As a special bonus issue, consider the brewing controversy over deaconesses. Francis has promised to reopen his commission examining the question after the Synod mentioned that in the Synod fathers’ consultations, the indigenous people of the Amazon demanded deaconesses. I will set to one side how curious it is that the people of the Amazon happened to demand action on one of the modernists’ obsessions and in precisely the manner that the modernists want. The deaconess controversy is simply a heightening of the contradiction inherent in the teaching that the diaconate is a ministry of humble service, as opposed to part of the sacramental priesthood. This issue began with Lumen gentium (no. 29) and was enshrined in the Code of Canon Law by Benedict XVI in Omnium in mentem. The suggestion that Benedict opened the door to female deacons has been pretty firmly rejected by Archbishop Georg Gänswein, but the diaconate as a ministry of humble service, as opposed to a liturgical ministry and part of the sacramental priesthood, presents contradictions. It is also historically incorrect, but that’s another story.

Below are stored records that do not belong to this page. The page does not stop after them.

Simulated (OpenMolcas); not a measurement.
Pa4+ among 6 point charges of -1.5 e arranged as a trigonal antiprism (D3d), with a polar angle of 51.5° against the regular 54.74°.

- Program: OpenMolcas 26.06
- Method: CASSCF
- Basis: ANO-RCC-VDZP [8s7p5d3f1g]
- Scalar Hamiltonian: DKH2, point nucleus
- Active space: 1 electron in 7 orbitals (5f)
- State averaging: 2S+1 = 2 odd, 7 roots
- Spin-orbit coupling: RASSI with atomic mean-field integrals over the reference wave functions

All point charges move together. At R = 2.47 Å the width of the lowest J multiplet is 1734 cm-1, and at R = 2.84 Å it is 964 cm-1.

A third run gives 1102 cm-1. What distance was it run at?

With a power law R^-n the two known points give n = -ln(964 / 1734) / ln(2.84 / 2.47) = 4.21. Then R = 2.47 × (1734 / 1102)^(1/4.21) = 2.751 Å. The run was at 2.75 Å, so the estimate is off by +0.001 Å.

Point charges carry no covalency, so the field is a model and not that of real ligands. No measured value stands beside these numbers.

For all of these reasons, I think the notion that Francis represents a significant break with John Paul II particularly is misguided. Francis has, as I have said, heightened contradictions inherent in John Paul’s magisterium or continued practices that John Paul was criticized sharply for. To the extent that Francis represents a crisis for conservative Catholicism, it is ultimately a crisis that has existed for some time. Conservative Catholics, for reasons I think have more to do with broadly political reasons, have simply failed to engage meaningfully with the issues John Paul presented during his pontificate and find themselves confronted with clearer expressions of those issues by Francis.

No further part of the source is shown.